NIST Acknowledges First Four Quantum-Resistant Encryption Tools


The US Department of Commerce’s National Institute of Standards and Technology (NIST) has selected the first-ever group of encryption tools that could potentially withstand the attack of a quantum computer.

The four selected encryption algorithms will now reportedly become part of NIST’s post-quantum cryptographic (PQC) standard, which should be finalized in about two years.

More specifically, for general encryption (used for access to secure websites), NIST has selected the CRYSTALS-Kyber algorithm.

For digital signatures, on the other hand,  NIST has selected the three algorithms CRYSTALS-Dilithium, FALCON and SPHINCS+.

“NIST constantly looks to the future to anticipate the needs of U.S. industry and society as a whole, and when they are built, quantum computers powerful enough to break present-day encryption will pose a serious threat to our information systems,” commented NIST Director Laurie E. Locascio.

 “Our post-quantum cryptography program has leveraged the top minds in cryptography — worldwide — to produce this first group of quantum-resistant algorithms that will lead to a standard and significantly increase the security of our digital information.”

Locascio also confirmed that NIST is currently considering four additional algorithms to be included in the standard to develop a robust variety of defense tools. The finalists from that round will be announced at a future date.

“NIST’s announcement […] is a key milestone in the development of quantum-resistant security practices,” Edlyn Teske, a senior crypto expert at Cryptomathic, told Infosecurity Magazine.

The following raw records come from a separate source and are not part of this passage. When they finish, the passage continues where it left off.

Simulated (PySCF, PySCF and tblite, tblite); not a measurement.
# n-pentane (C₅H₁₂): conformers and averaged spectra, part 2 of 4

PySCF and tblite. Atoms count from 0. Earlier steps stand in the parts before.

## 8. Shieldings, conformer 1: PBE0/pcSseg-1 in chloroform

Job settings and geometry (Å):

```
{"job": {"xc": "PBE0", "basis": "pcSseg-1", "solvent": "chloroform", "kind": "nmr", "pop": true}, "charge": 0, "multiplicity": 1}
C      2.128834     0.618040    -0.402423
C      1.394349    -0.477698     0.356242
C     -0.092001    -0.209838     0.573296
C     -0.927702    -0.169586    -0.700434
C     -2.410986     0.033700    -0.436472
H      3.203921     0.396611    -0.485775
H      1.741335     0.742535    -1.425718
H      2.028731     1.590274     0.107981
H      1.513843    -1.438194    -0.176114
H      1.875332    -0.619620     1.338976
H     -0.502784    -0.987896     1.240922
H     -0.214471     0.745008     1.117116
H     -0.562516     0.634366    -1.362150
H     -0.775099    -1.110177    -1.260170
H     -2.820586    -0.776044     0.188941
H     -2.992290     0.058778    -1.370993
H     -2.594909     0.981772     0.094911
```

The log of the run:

“In practice, this means that [Chief Security Officers] need to take stock of their organization’s ability to rapidly switch the cryptographic algorithms that underpin your data security, without upending your entire infrastructure – an approach commonly known as being ‘crypto-agile.’ 

According to Teske, organizations that invest time and money into achieving true crypto-agility as a near-term priority will be ready to deploy NIST-standardized algorithms as they become available.

“[They will also] be much better prepared to protect their assets from post-quantum threats than those who wait.”